I'm failing to understand the example of the problematic arbitrageur given above.
If I am reading this link correctly: the NASDAQ fee schedule already provides
no liquidity rebates for shares executed below $1.00.
http://www.nasdaqtrader.com/trader/tradingservices/productservices/pricesheet/pricing.stm
Further it seems that execution fees were capped at 0.1% of total dollar
volume for liquidity removing trades executed below $1.00.
So how can the example above ever have worked with a penny stock?
Sorry if this is just an elementary misunderstanding, but I am confused.
If I am reading this link correctly: the NASDAQ fee schedule already provides
no liquidity rebates for shares executed below $1.00.
http://www.nasdaqtrader.com/trader/tradingservices/productservices/pricesheet/pricing.stm
Rebate for Adding Liquidity for All Securities
Greater than 35 million shares added: $0.0025
Greater than 20 million shares added: $0.0022
All others: $0.002
There will be no rebate for NASDAQ-listed
shares that execute below $1.00.
Further it seems that execution fees were capped at 0.1% of total dollar
volume for liquidity removing trades executed below $1.00.

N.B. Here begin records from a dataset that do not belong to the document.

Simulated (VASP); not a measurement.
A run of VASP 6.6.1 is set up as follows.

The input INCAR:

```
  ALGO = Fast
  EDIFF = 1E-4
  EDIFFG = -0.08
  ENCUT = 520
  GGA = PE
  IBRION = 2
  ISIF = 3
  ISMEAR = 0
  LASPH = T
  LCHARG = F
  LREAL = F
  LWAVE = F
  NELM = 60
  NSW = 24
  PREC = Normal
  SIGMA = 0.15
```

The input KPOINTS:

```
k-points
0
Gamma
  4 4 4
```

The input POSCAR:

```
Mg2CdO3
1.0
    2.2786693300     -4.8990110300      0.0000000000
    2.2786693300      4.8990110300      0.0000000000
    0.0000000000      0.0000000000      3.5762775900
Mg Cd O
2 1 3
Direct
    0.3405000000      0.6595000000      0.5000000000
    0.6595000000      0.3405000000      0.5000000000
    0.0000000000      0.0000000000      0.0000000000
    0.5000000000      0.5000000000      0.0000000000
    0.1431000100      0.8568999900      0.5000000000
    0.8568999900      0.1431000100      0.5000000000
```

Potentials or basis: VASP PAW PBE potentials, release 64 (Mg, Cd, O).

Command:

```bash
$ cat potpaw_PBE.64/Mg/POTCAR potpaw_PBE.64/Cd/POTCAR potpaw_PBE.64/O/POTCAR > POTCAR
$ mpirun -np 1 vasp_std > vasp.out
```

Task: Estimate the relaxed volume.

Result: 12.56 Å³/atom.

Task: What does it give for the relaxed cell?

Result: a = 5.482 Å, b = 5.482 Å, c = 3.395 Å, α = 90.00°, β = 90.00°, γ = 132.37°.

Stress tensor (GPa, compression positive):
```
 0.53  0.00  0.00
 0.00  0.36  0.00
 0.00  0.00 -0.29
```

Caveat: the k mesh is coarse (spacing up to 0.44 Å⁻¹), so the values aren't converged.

Execution Fees for Removing Liquidity for All Securities
Greater than 35 million shares added and greater than 55 million shares removed or routed: $0.0026
Greater than 25 million shares added and greater than 65 million shares removed or routed: $0.0026
Greater than 20 million shares added and greater than 35 million shares removed or routed: $0.0028
NASDAQ-listed shares that execute with a share price below $1.00 are 0.1% (i.e., 10 basis points) of total dollar volume of the transaction to remove liquidity. Orders executed outside of the NASDAQ facility will be charged execution fees for routing.
So how can the example above ever have worked with a penny stock?
Sorry if this is just an elementary misunderstanding, but I am confused.